I suspect this is probably unique to me.  Can you point me to the code? 
 I've looked in tools.py and dal.py but I can't find the exact spot where 
Python True becomes 'T'.

All the inserts were done using grid or SQLFORM.

Here is the output from psql:
 is_active           | character(1)                | 

Notice there's no default for is_active.

Here is the select that was failing.

This is the only table I have where is_active isn't boolean.  
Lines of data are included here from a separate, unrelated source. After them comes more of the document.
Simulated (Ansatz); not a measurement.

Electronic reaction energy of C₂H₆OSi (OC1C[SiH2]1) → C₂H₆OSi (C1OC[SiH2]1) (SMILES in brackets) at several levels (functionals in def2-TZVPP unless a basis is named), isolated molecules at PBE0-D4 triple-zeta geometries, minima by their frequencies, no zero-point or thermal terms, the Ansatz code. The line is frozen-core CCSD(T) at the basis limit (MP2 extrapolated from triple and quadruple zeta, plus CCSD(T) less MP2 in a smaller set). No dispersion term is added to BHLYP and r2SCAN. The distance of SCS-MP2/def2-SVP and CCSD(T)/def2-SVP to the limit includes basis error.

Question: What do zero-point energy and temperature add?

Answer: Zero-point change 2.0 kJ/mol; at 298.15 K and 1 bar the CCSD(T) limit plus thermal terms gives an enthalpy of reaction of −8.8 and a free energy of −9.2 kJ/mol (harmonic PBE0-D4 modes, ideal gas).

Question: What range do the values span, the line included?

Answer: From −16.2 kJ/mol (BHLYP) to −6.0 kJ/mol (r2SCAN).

Here's the failing query, but I don't think it will tell us anything. 
 Using _lastsql, I could see that it was clearly looking for a 'T' in 
is_active.

    rows = db(db.customer_order.customer_id==customer_id).select(
            db.customer_order.id, db.customer_order.created_on, 
            db.customer_order_products.id,
            join = [
                db.customer_order_products.on(
                    db.customer_order_products.customer_order_id==
                    db.customer_order.id,
                    ),
                    ]
            )


On Thursday, May 23, 2013 11:06:19 PM UTC-4, Massimo Di Pierro wrote:
>
> This is a backward compatibility issues. The fact that it inserts a 't' 
> instead of a 'T' is more of a concern to me. How was the query built?
>
> The source clearly says:
>    TRUE = 'T'
>    FALSE = 'F'
>
> On Thursday, 23 May 2013 16:21:18 UTC-5, Cliff Kachinske wrote:
>>
>> auth.signature appends a "boolean" field called is_active to a table. 
>>  The default is True.
>>
>> Under the covers it's not really boolean, it's char(1).  When you insert 
>> a record, is_active is set to "t".  That's right, a lowercase t.
>>
>> Today I had the kind of problem where queries were missing records.  It 
>> turns out that the DAL was emitting queries looking for 'T' in is_active.
>>
>> The queries were missing records because Postgres is case sensitive in 
>> char fields.  
>>
>> I don't really understand why the dal adapters for Postgres transmogrify 
>> boolean fields to char(1) when Postgres supports boolean fields.  The nice 
>> thing about that is Postgres boolean fields do not care about case.
>>
>> The easy fix for this problem is make sure that any fields you have 
>> defined as boolean in your models are also boolean in Postgres.